Adler and Gluck also said that conservative Justices Neil Gorsuch and Samuel Alito had made rulings on previous cases that suggested they could rule against the Trump administration on this case.

It’s unclear exactly how fast Senate Majority Leader Mitch McConnell (R-Ky.) will move to push through a confirmation. While President Trump called on Saturday for his pick to be confirmed “without delay,” it would be an incredible rush for McConnell to get someone confirmed in the next six weeks before the election.

By tradition, a new justice doesn’t participate in deciding cases if they miss oral arguments, and the current Nov. 10 date for oral arguments means that eight justices could hear and rule on the case.

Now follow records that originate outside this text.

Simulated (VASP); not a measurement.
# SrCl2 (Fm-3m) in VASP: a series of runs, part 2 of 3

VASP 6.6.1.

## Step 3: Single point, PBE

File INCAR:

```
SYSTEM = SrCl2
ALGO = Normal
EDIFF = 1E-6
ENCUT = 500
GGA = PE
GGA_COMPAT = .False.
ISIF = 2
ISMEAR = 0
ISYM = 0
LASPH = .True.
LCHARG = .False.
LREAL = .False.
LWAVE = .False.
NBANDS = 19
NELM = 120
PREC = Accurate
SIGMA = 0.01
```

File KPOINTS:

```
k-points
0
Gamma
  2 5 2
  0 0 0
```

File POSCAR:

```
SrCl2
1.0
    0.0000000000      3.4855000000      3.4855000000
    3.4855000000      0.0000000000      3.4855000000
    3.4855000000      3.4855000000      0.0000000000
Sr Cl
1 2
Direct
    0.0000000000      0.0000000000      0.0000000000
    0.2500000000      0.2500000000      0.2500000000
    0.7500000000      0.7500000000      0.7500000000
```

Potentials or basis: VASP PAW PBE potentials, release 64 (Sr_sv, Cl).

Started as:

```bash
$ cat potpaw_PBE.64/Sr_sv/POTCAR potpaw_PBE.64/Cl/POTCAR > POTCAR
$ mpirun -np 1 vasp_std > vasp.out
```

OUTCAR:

If the court splits 4-4, the case would get kicked back to the lower courts. In both the trail and circuit court, conservative justices ruled against Obamacare’s constitutionality, but they’ve yet to establish exactly what parts of the law would be struck down. That means in the event of a split Supreme Court decision, the process would likely start over, with a trial court ruling necessary to outline what parts of the law should be struck down that would get appealed to the circuit court before it rises again to the Supreme Court.

Alternately, a deadlocked Supreme Court could decide to rehear the case once a new justice is confirmed.

Even if the Supreme Court strikes down the law, if Joe Biden wins the presidency and Democrats take the Senate, they could reinstate the individual mandate’s penalties by a majority vote and thus resurrect the law, or expand it, as Biden has pushed to do. But that would take a majority to support bringing back the law, not exactly a sure thing heading into the election.

It’s unclear exactly where things go from here. But what looked like a politically motivated and legally tendentious attack on Obamacare from Republican officials suddenly appears like it could actually succeed.

“There’s more risk now that it could be invalidated,” said University of Richmond School of Law professor Carl Tobias told VICE News.